[bug] LlamaIndexInstrumentor not working for BaseEmbeddings.get_text_embeddings_batch()

P1et1e commented 2 months ago

Describe the bug UI only shows request results of the last call of get_text_embbeddings_batch. So only the embeddings of the last 10 chunks are traced.

To Reproduce Using LLamaIndex SimpleDirectoryReader to read in a PDF file and generate a VectorStoreIndex.from_documents() using AzureOpenAIEmbeddings.

Expected behavior I expected to have multiple Traces under the span BaseEmbeddings one for each call of get_text_embeddings_batch and not only for the last call. Want to have a proper observability by tracing all calls to the embedding model API and also want to be able to use all embeddings for Inference.

Screenshots If applicable, add screenshots to help explain your problem.

Desktop (please complete the following information):

OS: Ubuntu
Version 20.04

axiomofjoy commented 2 months ago

Thanks @P1et1e. Can you send a snippet to reproduce the issue?

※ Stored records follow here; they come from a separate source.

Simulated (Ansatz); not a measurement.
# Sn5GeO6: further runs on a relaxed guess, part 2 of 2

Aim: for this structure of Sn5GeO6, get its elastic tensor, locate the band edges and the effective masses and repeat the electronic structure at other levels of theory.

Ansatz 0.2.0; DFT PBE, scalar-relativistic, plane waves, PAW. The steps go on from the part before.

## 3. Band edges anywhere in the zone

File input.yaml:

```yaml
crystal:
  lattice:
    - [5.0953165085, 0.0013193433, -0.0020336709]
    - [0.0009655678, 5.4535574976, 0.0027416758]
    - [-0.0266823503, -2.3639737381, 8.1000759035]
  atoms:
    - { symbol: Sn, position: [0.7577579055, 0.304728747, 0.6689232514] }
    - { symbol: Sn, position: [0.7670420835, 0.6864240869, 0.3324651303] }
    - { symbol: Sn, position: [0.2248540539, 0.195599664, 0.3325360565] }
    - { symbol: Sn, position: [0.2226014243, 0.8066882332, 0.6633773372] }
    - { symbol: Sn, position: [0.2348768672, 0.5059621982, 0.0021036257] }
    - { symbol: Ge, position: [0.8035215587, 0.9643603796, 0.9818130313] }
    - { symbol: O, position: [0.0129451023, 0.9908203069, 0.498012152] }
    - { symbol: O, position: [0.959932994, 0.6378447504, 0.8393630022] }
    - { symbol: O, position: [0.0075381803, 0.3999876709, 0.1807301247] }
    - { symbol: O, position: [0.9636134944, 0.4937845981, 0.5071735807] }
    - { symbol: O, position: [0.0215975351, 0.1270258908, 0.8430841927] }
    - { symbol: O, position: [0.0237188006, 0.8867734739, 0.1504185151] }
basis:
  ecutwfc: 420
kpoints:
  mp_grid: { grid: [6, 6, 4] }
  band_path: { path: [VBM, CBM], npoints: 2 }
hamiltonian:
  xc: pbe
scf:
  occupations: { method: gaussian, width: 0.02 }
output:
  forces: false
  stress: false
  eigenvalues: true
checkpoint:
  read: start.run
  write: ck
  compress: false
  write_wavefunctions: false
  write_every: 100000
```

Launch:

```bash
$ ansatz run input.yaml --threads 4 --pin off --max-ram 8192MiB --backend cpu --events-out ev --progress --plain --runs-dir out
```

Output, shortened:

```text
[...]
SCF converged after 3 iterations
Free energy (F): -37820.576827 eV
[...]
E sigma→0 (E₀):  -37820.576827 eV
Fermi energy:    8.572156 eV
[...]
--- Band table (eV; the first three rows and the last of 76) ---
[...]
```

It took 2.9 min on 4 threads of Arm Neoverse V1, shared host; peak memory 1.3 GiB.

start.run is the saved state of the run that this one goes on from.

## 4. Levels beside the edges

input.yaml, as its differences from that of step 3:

P1et1e commented 2 months ago

from llama_index.core import VectorStoreIndex, SimpleDirectoryReader from llama_index.embeddings.azure_openai import AzureOpenAIEmbedding from phoenix.trace import using_project from openinference.instrumentation.llama_index import LlamaIndexInstrumentor from openinference.instrumentation.langchain import LangChainInstrumentor from opentelemetry.exporter.otlp.proto.http.trace_exporter import OTLPSpanExporter from opentelemetry.sdk import trace as trace_sdk from opentelemetry.sdk.trace.export import SimpleSpanProcessor tracer_provider = trace_sdk.TracerProvider() tracer_provider.add_span_processor( SimpleSpanProcessor(OTLPSpanExporter("http://127.0.0.1:6006/v1/traces")) ) LlamaIndexInstrumentor().instrument( skip_dep_check=True, tracer_provider=tracer_provider, ) ada_002_embeddings = AzureOpenAIEmbedding() required_exts = [".pdf"] documents = SimpleDirectoryReader( input_dir="/dir/path/", required_exts=required_exts, recursive=True, ).load_data() with using_project("indexing"): index = VectorStoreIndex.from_documents( documents, embed_model=ada_002_embeddings )

@axiomofjoy And I am running a arize/phoenix docker container.
When I have a PDF Document with around 1400 Pages (Slides of a presentation), I have default one Document/Chunk per page. In the trace in the Phoenix UI I can see One Trace of kind embedding with name BaseEmbedding.get_text_embedding_batch under this trace only the Embeddings for the last batch of 10 are shown. When I click on Attributes i can see a json where under the key input there is a field value that contains an object with key texts where there is a list of all text chunks. I expected to see all embeddings there. Maybe even get a Span for each batch of embeddings.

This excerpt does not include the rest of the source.